What would the lives of gay men be like today if AIDS never happened?

Filmmaker Leo Herrera’s answer to that question is a genre-busting web series Fathers. A dreamlike mix of actual historical information and clever wish-fulfilment — with plenty of sex for good measure — Herrera’s series takes us on quite a fantastical journey (the complete series is included in one video, below).

Fathers also gave me a strange pang of discomfort. As someone who has chronicled the epidemic since it began, there was a small but persistent voice in my head as I watched the series, and it kept saying “how dare he…?”

Dare what, exactly? Dare to wipe away our history, including our triumphs and activism during the 80s? That was part of it, but I have to consider the possibility that something in me doesn’t want My Great Tragedy taken from me. Without my identity as someone inextricably bound to HIV/AIDS, who am I?

The more important question, Herrera asks, is Who might I have been? What else might I have accomplished? It feels heretical for me to imagine, and that’s what makes Fathers such an important work of art. It dares to consider it.

In my interview with Leo Herrera, we discussed this very tension that Fathers brings viewers like me, but not before I questioned him about his fixation on leather men and the amount of unbridled sex his series features.

Here is our lightly edited conversation. I left in all the juiciest parts. By the way, you can still contribute to the series to help them take it to a wider audience on their Facebook fundraising page.

Fathers Complete Series (45 Mins) Episodes 1-5, by Leo Herrera from Herrera Images on Vimeo.

MARK: Leo thanks for this interview, and for your art. I’ve just finished watching Fathers again and it has me reeling. So many thoughts, about what could have been.

LEO: I bet! It usually takes folks a minute or two to process.

You love leather men. Let’s start there. And drag queens. And black and brown men. But especially leather men, it would appear. What’s the attraction, literally and figuratively?

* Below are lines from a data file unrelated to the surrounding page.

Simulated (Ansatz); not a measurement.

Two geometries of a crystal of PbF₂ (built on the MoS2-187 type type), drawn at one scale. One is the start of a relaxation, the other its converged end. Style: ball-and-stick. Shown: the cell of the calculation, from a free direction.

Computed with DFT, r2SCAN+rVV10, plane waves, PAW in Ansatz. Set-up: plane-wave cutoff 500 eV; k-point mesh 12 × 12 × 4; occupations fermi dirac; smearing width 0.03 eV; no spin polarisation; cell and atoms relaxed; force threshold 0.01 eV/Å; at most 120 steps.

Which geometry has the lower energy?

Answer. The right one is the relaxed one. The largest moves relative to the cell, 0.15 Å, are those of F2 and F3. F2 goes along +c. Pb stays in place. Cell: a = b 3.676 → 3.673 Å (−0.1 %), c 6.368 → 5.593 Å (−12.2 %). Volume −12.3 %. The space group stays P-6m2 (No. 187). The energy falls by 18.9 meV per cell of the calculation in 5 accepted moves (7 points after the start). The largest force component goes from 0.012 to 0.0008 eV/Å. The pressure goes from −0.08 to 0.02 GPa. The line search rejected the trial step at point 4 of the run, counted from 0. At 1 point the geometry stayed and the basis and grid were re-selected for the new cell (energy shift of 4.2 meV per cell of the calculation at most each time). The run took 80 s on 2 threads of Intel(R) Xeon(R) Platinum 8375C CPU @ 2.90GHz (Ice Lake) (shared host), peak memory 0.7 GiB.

I do love leather men and they are all over these episodes. That was one of the launching points of the entire project, when I first started to figure out the wildest visuals, I saw a leatherman, in full code, at The White House. I sort of worked backwards from that.

You could start a Just For Fans page with all the leatherman footage you have.

There is so much of it that I wasn’t able to include, too. Some of it was heartbreaking to edit out.

You hadn’t been involved or attracted to this community prior to this project?

Oh, I absolutely have, you can’t have lived your 20’s in San Francisco and not been affected by the leather community. I think the entire concept of the leather community, from the obvious sexual intrigue, to the family structures are important, and I think that in many ways, the leather community were sort of our infantry and generals for so much of our early modern queer culture. I love the family and tribal dynamics.

Yes, true, true.

And one of the first places we start to lose in cities are our leather bars, and it’s always heartbreaking to me.

Yeah, my leather friends are really troubled by their dwindling spaces.

But equally interesting has been, how no matter what city you go to, if you visit an Eagle, you know exactly what to expect and how to behave. That’s really powerful to me.

Oh, and I have to say how brilliant and right it felt to see (“The Celluloid Closet” author and early gay activist) Vito Russo as President of the United States.

Right! That was one of the first choices made early on in the project. I adore him, as an activist and a film buff. I thought how tickled he’d be to use a low budget movie to make him president.

(POZ Magazine founder and activist) Sean Strub had a romance with Vito for about five minutes back in the day.

I know, he told me about it. He told me a lot of wonderful Vito stories and what it means to hold on to our history and be storytellers when everyone else is gone. That affected me deeply.

But we digress. Your series. Geez, the sex! Much of an episode is devoted to Stonewall Nation as a place of sexual freedom and even debauchery for LGBT people. Is that what Harvey Milk and Vito Russo were fighting for?

I think they were fighting for so much more than that, but our sexual freedoms are at the core of so much of what we do and the first thing to go in times of oppression. How can you imagine a world without AIDS without frankly, and sometimes graphically, showcasing what sex could have been?

The sex is also a sore spot, as it were, for many activists because so much of the early debates within the gay community as AIDS was emerging were between those who were in favor of sexual restraint (like closing the baths) versus those who resented our new sexual revolution being interrupted or impeded. Your vision ramps that sexual revolution right up again.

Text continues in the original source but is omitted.